Abraham Lincoln, in his Second Inaugural Address, quoted Matthew 7:1-3, a scripture which has become inextricably linked to the papacy of Pope Francis:
“Let us judge not, that we be not judged.”
Lincoln sought to move this nation forward with as little hate as possible; and so he repeated that “judge not” line when Senator Charles Sumner of Massachusetts called for Jefferson Davis, President of the Confederate States, to be hanged.
In 1858, speaking in Springfield, he delivered what has become known as his “House Divided” speech. In it, he quoted the words of Christ,
“A house divided against itself cannot stand.”
And why did he begin his Gettysburg Address “Four score and seven years ago” instead of using the more familiar “eight-seven years”? Like many other speeches and letters from America’s 16th president, the speech is colored with biblical references and learning. The Old Testament uses the term “two score” instead of “forty” and “four score” instead of “eighty”; and Lincoln had immersed himself in Scripture throughout his lifetime.
I’ve been reading Lincoln’s Daily Devotional, a small book with an Introduction by Carl Sandburg. The tiny book includes a scriptural meditation for every day of the year. For June 10, for example, the meditation is:
Seek the Edification of Our Neighbour
Let every one of us please his neighbour for his good to edification. —Rom. xv. 2.
May I from every act abstain,
That hurts or gives another pain:
Still may I feel my heart inclin’d
To be the friend of all mankind.
I imagine President Lincoln opening the pages of the book each morning and reading that brief scripture and prayer, then recalling it throughout the day–making the Word of God his constant companion and guide.
In his Introduction to Lincoln’s Daily Devotional, Sandburg includes a meditation by William Eleazar Barton, a clergyman, historian, and author of books such as Parables of a Country Parson and The Soul of Abraham Lincoln. Barton brought together Lincoln’s scriptural references to create a statement of faith in Lincoln’s own words. Barton sometimes changed the text, transposing pronouns from plural to singular, and prefixing the words “I believe.” The result was almost liturgical, containing expressions like these:
“I believe in penitential and pious sentiments, in devotional designs and purposes, in homages and confessions, in supplications to the Almighty, solemnly, earnestly, reverently.
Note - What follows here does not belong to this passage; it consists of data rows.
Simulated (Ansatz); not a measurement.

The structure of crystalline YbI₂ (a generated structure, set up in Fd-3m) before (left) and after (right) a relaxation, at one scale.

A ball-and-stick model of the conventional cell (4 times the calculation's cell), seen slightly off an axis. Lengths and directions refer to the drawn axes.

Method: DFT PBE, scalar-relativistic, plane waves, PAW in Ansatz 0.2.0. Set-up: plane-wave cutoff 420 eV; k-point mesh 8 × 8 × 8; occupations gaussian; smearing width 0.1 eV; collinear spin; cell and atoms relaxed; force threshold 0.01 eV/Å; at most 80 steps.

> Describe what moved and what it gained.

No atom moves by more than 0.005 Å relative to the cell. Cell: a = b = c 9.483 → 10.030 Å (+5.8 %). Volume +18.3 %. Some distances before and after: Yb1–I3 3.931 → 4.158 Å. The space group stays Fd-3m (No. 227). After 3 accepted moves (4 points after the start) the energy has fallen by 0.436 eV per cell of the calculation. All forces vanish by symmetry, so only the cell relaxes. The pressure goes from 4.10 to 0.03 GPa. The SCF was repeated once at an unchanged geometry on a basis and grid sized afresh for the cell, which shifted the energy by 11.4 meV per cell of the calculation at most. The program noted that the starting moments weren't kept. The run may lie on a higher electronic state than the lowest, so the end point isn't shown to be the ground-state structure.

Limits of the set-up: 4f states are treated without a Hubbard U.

I believe in blessings and comfort from the Father of Mercies to the sick, the wounded, the prisoners, and to the orphans and widows.
I believe it pleases Almighty God to prolong our national life, defending us with His guardian care.
I believe in His eternal truth and justice.
I believe the will of God prevails; without Him all human reliance is vain; without the assistance of that Divine Being I cannot succeed; with that assistance I cannot fail.
I believe I am a humble instrument in the hands of our Heavenly Father; I desire that all my works and acts may be according to His will; and that it may be so, I give thanks to the Almighty and seek His aid.
I believe in praise to Almighty God, the beneficent Creator and Ruler of the Universe.